Expanding Presuppositional Principles: Transcendental Argument, Epistemology, and the Impossibility of the Contrary

 The O.G. of Presuppositionalism.

In a previous article, I discussed some of the basic principles of presuppositionalism. Here, I’d like to expand on those foundations and develop a few core arguments more thoroughly.


1. Transcendental Argument

In that earlier piece, I briefly introduced the form of the transcendental argument (TAG) and noted the diversity of its formulations. The key issue is that TAG is not a single argument but a family of arguments that share a common structure. I believe it’s legitimate to utilize multiple forms of TAG, depending on the philosophical context.

One objection, raised by David Reiter, claims that TAG fails to demonstrate that God is the necessary precondition for intelligibility. He argues that TAG either:

  • (a) is too weak to demonstrate that the Christian God necessarily exists, or
  • (b) merely shows that God exists in the actual world, which is inadequate.

In response, Dr. James Anderson observes that Van Til’s version of TAG had modal implications:

“Van Til held not merely that God’s existence is a necessary condition of human thought (knowledge, predication, argumentation, etc.) but that his existence is a necessary condition of the possibility of such thought. Even had there been no human thought in actuality, God would still have had to exist.”

From this insight, Anderson formulates a Modal TAG:

  • (P1) Possibly, Human Thought.
  • (P2) Necessarily, possibly, Human Thought.
  • (P3) Necessarily, if possibly Human Thought, then Christian Theism.
  • (P4) If necessarily, possibly Human Thought, then necessarily Christian Theism.
  • (C5) Therefore, necessarily, Christian Theism.
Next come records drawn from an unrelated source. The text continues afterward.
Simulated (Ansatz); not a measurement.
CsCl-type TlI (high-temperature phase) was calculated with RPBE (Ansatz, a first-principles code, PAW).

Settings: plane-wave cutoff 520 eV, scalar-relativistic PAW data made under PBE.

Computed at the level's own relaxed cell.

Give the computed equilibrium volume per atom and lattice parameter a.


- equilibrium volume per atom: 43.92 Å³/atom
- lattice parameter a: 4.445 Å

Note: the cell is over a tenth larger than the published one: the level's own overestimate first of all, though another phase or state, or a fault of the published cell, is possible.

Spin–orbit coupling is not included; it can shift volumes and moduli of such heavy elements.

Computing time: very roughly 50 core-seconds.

Another influential formulation comes from Dr. Michael Butler, a student of Greg Bahnsen. Butler uses a disjunctive syllogism structure:

A TA takes on (roughly) the following form: For x to be the case, y must also be the case because y is the necessary precondition of x; since x is the case, y must be the case.

Disjunctive form:

  • P1. Either the Christian worldview or autonomy is the precondition of intelligibility.
  • P2. It is not the case that autonomy accounts for intelligibility.
  • C. Therefore, Christian theism is the precondition for intelligibility.

For a further variation, see the Don Collett version of TAG as explained by Robin Ingles-Barrett.


2. Revelational Epistemology

A major feature of revelational epistemology is its open acknowledgment of epistemic circularity. This differs from vicious circularity: the conclusion is not used as a premise but operates as a presupposition of the entire argument. This kind of circularity is common in epistemology, as scholars like William Alston have recognized.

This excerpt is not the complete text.